Adolescence is a difficult time for anyone. It’s a time of great character change, social pressures, and of starting to find one’s place in the world. For many teens, the ability to express these difficulties by playing a musical instrument is immeasurably rewarding. Though your child may be discouraged for not having picked up an instrument earlier, they are far from being too old to learn a new trick or two. People have even been known to pick up musical instruments well into their retirement. In fact, learning an instrument involves coming to terms with the ideas of failure, persistence, and continuous development, concepts which will have a place in many parts of your teen’s life in the coming years. So, which instrument is right for your teen? This isn’t a decision that should be taken lightly, learning an instrument takes countless hours of dedication and focus, something teens all too often struggle with. So if you really want them to stick to it, the best thing to do is to help them choose an instrument that aligns with their interests.

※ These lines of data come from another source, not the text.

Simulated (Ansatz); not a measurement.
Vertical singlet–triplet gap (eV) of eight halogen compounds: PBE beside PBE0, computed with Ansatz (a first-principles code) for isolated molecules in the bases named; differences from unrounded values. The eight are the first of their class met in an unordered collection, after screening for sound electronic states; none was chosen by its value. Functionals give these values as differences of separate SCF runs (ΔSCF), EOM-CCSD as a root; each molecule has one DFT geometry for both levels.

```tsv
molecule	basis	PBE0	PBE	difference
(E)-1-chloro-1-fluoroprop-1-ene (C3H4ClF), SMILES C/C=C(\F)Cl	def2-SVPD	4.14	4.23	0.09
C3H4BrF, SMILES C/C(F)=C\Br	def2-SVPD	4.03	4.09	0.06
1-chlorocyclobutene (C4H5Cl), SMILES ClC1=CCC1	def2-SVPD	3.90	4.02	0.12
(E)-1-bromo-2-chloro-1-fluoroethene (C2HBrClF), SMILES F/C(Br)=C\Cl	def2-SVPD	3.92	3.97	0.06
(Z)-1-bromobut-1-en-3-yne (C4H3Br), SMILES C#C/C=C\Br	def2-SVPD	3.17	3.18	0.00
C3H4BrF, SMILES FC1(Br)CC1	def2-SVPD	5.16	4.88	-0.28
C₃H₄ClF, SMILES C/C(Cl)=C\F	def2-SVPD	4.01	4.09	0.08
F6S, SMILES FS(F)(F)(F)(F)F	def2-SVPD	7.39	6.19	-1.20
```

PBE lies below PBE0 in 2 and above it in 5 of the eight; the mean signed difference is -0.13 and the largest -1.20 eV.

The 5 Best Instruments For Teens
Drums for Homeschooling Teens
Learning the drums is an amazing experience. Not only are drums an incredibly versatile instrument, featuring in genres ranging from smooth jazz to electronic dance bangers, they are also seriously valuable for brain development, combining both the creative and logical/mathematical areas of the brain.
Once your teen gets a couple of lessons under their belt, they’ll be able to put the drums to good use for a cardio workout too – a fantastic way to let out that teenage angst. One thing to consider though is that a drum kit is pretty big, so you’ll probably need space in the garage or spare room. They are incredibly loud too, so if you have nearby neighbors or live in an apartment, this might not be the most suitable instrument.
Singing for Homeschooling Teens
Yes, vocals are an instrument too! And unlike the drums, they don’t take up any room at all. Learning to sing is incredibly rewarding; it develops both rhythmic and melodic understanding, and can be applied across a range of types of music.
Learning to sing is super cost-effective too, no need to go out and buy any expensive equipment. Confidence can be a huge issue when it comes to singing though. For some reason, we tend to be more shy about our developing singing abilities than we are about our terrible guitar playing…
If your teen isn’t particularly confident in general then they may struggle to perform in front of others, such as their teacher, or to practice at home when others are around.
Guitar for Homeschooling Teens
Pretty much everybody’s go-to instrument, the guitar is a great instrument for your teen to pick up. Whether they are interested in learning fingerpicked acoustic pieces, playing soaring blues solos or thrashing out a set of punk songs with their friends, the guitar will get them there.
There are a number of factors to consider when picking up the guitar, such as whether to start out on an acoustic or an electric guitar. Whichever you choose, it’s a good idea to invest a little cash in a decent guitar. Learning on an old or poorly constructed instrument is an easy way to lose interest, plus your teen may feel embarrassed bringing it along to lessons or social gatherings.
Keyboard for Homeschooling Teens
The piano is one of the most common instruments that children learn, however it may or may not interest your teen. Piano’s are big, heavy, and expensive too, which makes learning to play on a keyboard a suitable alternative.
Keyboards are also much more likely to pique your teen’s interest, as they can be used to control synthesizer instruments, which are incredibly common in a lot of dance and pop music. Of course, this depends on your teen’s musical interests, but purchasing a MIDI keyboard that connects to their laptop can give them access to a world full of sounds and textures, all using the same controller.
Violin for Homeschooling Teens
If your teen shuns bass-heavy pop music for the more refined, elegant and intricate sounds of orchestral and jazz music, then the violin might well be the instrument for them.
A decent violin can run up quite a bill though, as can the required lessons, so make sure you’re prepared for that. You should also prepare for a painful few weeks of practice until they get the hang of fingering and bow techniques. That said, most instruments have a pretty steep learning curve, and it’s unlikely that your teen will be performing beautiful sonatas for some time.
The world of musical instruments is wide, and we’ve barely touched the tip of the iceberg. Though the chances that your teen wants to pick up the tuba are pretty slim, you might be surprised. Spend a bit of time listening to some of their favorite songs with them, and try to identify what interests them most about it.